Growing more frustrated with Ireland’s abandoned properties left behind from the Celtic Tiger, ‘NAMA to Nature’ has taken to “guerrilla gardening,” or beautifying the eyesore properties through gardens and art.

Reuters reports on the movement that is gaining momentum in Dublin and beyond in Ireland. Born in the United States, “guerrilla gardening” involves beautification without permission. The general motive behind the ‘NAMA to Nature’ movement is that since taxpayers essentially own NAMA, then who is to say they do not own NAMA’s abandoned properties?

“Nobody asked us permission to buy it with our money so why should we seek permission to decorate it?” said one of the organisers of the initiative, who wished to remain anonymous.

“It's about taking a civil action against the grey area of a state body that doesn't allow for any transparency...There is no transparency in NAMA, and nobody knows what is happening with it,” said Serena Brabazon, one of the organizers of the movement.

Brabazon went on to say that the abandoned properties are a “nasty symbol of what’s been left behind” from the rise and debilitating fall of the Celtic Tiger.

“We are trying to empower people,” Brabazon added, “they don't have to sit behind these monstrosities, they can do something.”

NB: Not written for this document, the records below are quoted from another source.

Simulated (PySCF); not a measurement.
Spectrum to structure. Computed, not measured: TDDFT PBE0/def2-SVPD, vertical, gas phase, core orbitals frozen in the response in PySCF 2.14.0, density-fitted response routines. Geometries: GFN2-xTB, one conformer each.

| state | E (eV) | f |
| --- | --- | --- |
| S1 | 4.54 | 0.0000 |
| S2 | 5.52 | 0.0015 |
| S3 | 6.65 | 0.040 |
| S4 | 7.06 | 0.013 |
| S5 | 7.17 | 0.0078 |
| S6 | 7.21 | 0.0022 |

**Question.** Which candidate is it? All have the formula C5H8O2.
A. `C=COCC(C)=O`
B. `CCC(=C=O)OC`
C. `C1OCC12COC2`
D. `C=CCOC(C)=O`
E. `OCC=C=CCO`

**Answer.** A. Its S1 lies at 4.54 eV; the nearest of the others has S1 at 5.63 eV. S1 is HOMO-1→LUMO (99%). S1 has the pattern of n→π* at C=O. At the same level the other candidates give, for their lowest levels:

One such ‘NAMA to Nature’ ambush took place in Keshcarrigan in Leitrim. There, the “guerrillas” planted over 1,000 trees of different varieties on a site that has been an eyesore for years to locals.

Under the cover of the St. Patrick’s Day parade, another ambush took place in Dublin’s docklands. Members of ‘NAMA to Nature’ nailed paintings to the encapsulating walls of the 8-story concrete shell of what was supposed to be the Anglo Irish Bank headquarters, a location that remains a “potent symbol of the financial crisis” Ireland is currently embroiled in.

Suki Jobson (36) is a geo-political researcher who recently returned to Dublin after living in Britain for 20 years. “There is such deep frustration. What I've seen in response to the art thing and the trees, is that people are just dying for some way of expressing this frustration.”

“It's the white elephant in the room,” Jobson went on to add. “No-one's really talking about but we're all paying for. I came home specifically now because I wanted to get involved.”

In response to the “guerrilla gardening,” a spokesperson for NAMA said “Some people seem to use it (the word 'NAMA') as a generic term for anything that is not currently occupied but that's very misleading.” Of the 2,800 unfinished project sites in Ireland, NAMA only owns about ten percent.

A recent study from Ireland’s NUI Maynooth found that the presence of ghost estates would be around for years to come.